President Biden’s plan to cancel student debt and modify payments for millions of Americans could cost as much as $1 trillion, according to budget analysts, challenging the administration’s efforts to scale down the federal deficit.
Analysts expect strong interest in both debt cancellation and in programs that allow borrowers to pay a lower percentage of their income to keep up with their loans. The expected popularity of the policy could drive up costs and raise questions about whether the expense can be offset by other Biden administration policies, as the White House says.
The total price tag for the program could reach $1 trillion, according to the Penn Wharton Budget Model, a widely regarded analysis frequently cited by policy makers. Other analysts say the total bill could be nearly $500 billion, a range that shows the uncertainty and complexity of projecting the student-loan portfolio’s performance.

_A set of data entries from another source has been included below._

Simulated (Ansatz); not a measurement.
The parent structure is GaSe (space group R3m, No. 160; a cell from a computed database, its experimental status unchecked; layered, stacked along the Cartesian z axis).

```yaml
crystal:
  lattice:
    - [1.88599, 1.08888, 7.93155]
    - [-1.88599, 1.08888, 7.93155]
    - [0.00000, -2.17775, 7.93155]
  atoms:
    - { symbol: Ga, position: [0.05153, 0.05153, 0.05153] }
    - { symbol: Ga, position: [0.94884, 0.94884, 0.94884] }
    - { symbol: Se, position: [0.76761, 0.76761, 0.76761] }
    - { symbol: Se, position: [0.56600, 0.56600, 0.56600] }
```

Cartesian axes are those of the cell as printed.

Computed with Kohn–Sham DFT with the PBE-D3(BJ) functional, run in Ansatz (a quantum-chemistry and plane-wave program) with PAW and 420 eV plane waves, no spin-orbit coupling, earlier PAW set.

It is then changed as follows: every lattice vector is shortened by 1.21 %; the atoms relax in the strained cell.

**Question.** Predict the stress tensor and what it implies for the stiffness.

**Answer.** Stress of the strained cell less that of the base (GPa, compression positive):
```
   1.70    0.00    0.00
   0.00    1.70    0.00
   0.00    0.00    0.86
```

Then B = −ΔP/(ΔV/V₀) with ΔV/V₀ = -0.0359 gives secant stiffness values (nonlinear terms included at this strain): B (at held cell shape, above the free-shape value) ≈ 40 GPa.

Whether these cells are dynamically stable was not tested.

The White House hasn’t released comparable estimates of the policy’s total cost, though it said the debt-cancellation portion of the plan alone would reduce revenue the government receives from student-loan payments by about $240 billion over a decade.
The White House hasn’t proposed to raise taxes or other forms of revenue to offset the cost of the student-loan programs, but it says the debt-forgiveness portion is paid for through the reduction in the federal deficit that has occurred this fiscal year. The Biden administration has touted recent deficit reduction as an economic achievement and part of its strategy to counter inflation.
Some analysts say the student-loan programs move the federal budget in the other direction. “This action by the president will make the deficit bigger than it would be otherwise,” said Douglas Elmendorf, who served as director of the nonpartisan Congressional Budget Office during the Obama administration.